The possession proceedings the landlord is using are of questionable legality because he has not protected Courtenay’s rent deposit and failed to maintain the safety of gas appliances. Courtenay should be entitled to legal aid to defend the possession claim: the catch is that the court has not served a key document on Courtenay’s case – the landlord’s Particulars of Claim. Without this, she can’t apply for legal aid and no solicitor can prepare a proper defence.
Courtenay tried to speak to the Court office to find a way around this, but was unable to find anybody willing to discuss her situation. With the hearing scheduled for just 3 working days time, I drove Courtenay to Staines County Court hoping to get a copy of the Particulars of Claim. However the court office was shut. We then made a further 3 phone calls to HM Courts and Tribunals Service to try and find a solution. Eventually Courtenay was told she would have to write to the court, with no guarantee she would get a response in time. The alternative, to apply for an adjournment to the hearing, involved a £225 fee and no guarantee of a decision in time.

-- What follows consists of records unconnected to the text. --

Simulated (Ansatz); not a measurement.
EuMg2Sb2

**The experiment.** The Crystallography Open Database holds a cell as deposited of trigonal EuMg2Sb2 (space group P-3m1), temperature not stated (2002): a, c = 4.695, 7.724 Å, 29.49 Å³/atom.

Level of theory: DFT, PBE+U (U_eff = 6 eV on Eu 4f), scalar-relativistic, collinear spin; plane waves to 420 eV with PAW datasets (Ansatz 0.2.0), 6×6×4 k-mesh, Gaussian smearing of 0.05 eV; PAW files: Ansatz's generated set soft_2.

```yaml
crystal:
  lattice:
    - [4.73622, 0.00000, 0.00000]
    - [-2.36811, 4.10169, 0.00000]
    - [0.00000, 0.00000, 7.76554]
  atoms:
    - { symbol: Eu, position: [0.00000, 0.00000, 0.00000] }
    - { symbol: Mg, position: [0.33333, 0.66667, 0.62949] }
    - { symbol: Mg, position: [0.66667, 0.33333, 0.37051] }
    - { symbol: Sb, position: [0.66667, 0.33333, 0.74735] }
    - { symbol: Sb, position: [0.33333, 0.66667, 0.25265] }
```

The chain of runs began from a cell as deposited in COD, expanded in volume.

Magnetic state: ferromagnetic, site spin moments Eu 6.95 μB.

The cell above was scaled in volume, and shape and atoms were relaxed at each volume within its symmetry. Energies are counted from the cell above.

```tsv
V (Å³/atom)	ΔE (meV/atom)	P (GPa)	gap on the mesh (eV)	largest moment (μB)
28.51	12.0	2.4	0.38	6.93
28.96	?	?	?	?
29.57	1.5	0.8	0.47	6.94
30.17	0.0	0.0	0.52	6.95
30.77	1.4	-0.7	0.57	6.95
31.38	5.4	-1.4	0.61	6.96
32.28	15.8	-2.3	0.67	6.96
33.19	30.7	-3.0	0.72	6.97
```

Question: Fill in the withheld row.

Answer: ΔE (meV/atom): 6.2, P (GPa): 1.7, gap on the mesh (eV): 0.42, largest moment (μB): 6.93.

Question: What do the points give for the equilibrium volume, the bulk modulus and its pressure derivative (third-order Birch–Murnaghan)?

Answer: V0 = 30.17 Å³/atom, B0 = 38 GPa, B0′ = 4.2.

Recognising there was no hope of resolving this in time for the hearing, we tried to find out if a Duty Solicitor service was available to represent Courtenay to stand in place of full representation by a solicitor. This was also a dead-end.
Having exhausted our options for securing full legal representation, Safer Renting will attend court with Courtenay as a McKenzie friend (someone who helps a person represent themselves in court who is not a legal representative) or represent her if the judge on the day permits it.
I was struck by Courtenay’s grit and grace in the face of this hopeless farce. She talked to me during our car journey of the transformation that Rwanda has been through and just how determined the country’s leadership has been to reform the country. Our legal system must look to her as it does to me, like a badly moth-eaten jumper. As someone who has fought through genocide, studied to improve her skills, takes care of our elderly, all while bringing up a family single-handedly, she deserves so much better than this.